Regency Petroleum constructing truck stop
REGENCY Petroleum Limited (RPL) has commenced construction on what it says will be Jamaica’s first formal truck stop.
It will be located in Crawford, St Elizabeth, adjacent to its existing filling station. The project will operate under a dealer-owned and dealer-operated model, with RPL supplying fuel and franchising the location, a move the company believes will further boost its revenue streams.
“We are a pioneering company. We always want to be the first to implement new policies and innovations within this industry, and this is one of them,” said Andrew Williams, CEO of RPL, during a recent investor briefing on Investor Curated.
Williams also teased plans for another service station, noting that negotiations are still ongoing. While withholding full details he confirmed that construction is expected to begin by year end, with more information to be disclosed in the coming months. Meanwhile, the Crawford truck stop is slated for completion and opening around this time next year. RPL continues to pursue an aggressive growth strategy, with plans to expand its footprint across the island. Williams emphasised that while non-cash items like depreciation are impacting the company’s financials, its expansion efforts remain on track.
“You can expect another announcement or two before year end regarding our growth plans across the country,” he said with a smile.
Despite its expansion plans, Regency Petroleum is still unable to resume operations at its Savanna-la-Mar, Westmoreland service station, which was closed earlier this year following a fire at a nearby warehouse. The fire affected an adjoining facility that stored motor oils, lubricants and transmission fluids, prompting a shutdown due to safety concerns. The company said a full clean-up is required before the site can become operational again, as the materials involved pose environmental and health risks. Although Regency had anticipated being cleared to reopen by now, ongoing seepage across the site has delayed the process. Williams explained that the location had been dispensing only one product and was maintained more for sentimental reasons. But with the opening of newer stations in Paradise and Negril, traffic has been redistributed, resulting in no significant impact on revenue during the closure.

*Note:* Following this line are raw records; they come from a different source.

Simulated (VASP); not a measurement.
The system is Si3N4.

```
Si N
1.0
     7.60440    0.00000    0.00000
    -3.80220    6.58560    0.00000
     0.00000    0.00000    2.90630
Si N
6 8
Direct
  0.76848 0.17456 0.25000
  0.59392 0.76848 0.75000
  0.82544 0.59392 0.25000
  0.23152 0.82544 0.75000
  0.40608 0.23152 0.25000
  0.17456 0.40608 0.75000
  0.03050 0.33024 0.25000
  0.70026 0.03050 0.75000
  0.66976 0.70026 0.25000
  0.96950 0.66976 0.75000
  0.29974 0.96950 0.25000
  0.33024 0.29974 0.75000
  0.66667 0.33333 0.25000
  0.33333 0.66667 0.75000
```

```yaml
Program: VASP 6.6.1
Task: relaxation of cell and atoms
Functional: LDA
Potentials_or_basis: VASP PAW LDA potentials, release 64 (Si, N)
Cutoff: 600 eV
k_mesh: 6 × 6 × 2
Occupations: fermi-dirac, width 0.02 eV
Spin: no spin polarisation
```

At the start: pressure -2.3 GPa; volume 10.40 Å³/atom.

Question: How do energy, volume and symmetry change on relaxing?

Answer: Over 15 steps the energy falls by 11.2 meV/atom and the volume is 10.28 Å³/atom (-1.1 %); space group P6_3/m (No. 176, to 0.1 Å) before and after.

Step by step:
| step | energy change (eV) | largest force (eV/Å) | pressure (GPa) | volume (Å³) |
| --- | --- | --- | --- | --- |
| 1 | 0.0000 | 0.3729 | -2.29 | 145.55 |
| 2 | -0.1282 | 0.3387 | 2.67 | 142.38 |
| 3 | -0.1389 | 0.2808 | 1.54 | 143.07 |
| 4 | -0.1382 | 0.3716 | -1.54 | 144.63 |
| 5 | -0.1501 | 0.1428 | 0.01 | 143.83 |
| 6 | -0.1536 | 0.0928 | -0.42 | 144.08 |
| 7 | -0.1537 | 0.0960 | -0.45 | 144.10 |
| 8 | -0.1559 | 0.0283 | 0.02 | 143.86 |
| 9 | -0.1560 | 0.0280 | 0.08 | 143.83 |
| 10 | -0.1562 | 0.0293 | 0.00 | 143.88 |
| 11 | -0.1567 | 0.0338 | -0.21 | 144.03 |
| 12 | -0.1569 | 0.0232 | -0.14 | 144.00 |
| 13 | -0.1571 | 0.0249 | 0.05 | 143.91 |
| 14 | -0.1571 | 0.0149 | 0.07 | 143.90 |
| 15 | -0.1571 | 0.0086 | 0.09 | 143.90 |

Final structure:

“We are doing some evaluations on it now to see if it makes sense to continue. At the end of the day it is whatever is best for the company that we will do,” said Williams.
Regency Petroleum reported revenues of $434 million for the review period, reflecting a 7 per cent increase year over year. However, net profit fell sharply to $8.9 million, down by $33.7 million or 73.4 per cent compared to the corresponding period last year. The decline was attributed to a 44 per cent rise in total expenses, which climbed to $47.5 million. Jerry Grant, financial controller at Regency Petroleum, explained that the uptick in revenue was driven by performance across the company’s three full-service stations and fuel sales to DW People’s Choice Service Station. Still, the increase in operating costs, particularly non-cash items, weighed heavily on bottom-line performance.
“A significant increase in our depreciation charge, which is a non-cash write-off to the profit and loss statement, contributed to the rise in expenses. This is due to a substantial increase in our asset base, and we have to account for that write-off over the useful life of those assets,” Grant explained.
On the operational side, the company is cautiously eyeing expansion in the household LPG market. While acknowledging that the segment requires significant capital investment and carries a high risk of container loss, Regency has been gradually increasing its footprint. Over the past four to six months the company has made inroads into Hanover and the Lucea area, with Montego Bay seen as the next target, followed by Kingston, based on market demand. Williams noted that while LPG expansion is not currently a top priority, the company remains opportunistic and will move forward in phases where it sees strategic value. No definitive timeline was provided for the next phase of that expansion.
“It’s on the table because a huge market is there. We have a lot of room for growth to do in terms of the LPG over a period, so that’s very good for the company now,” said Williams.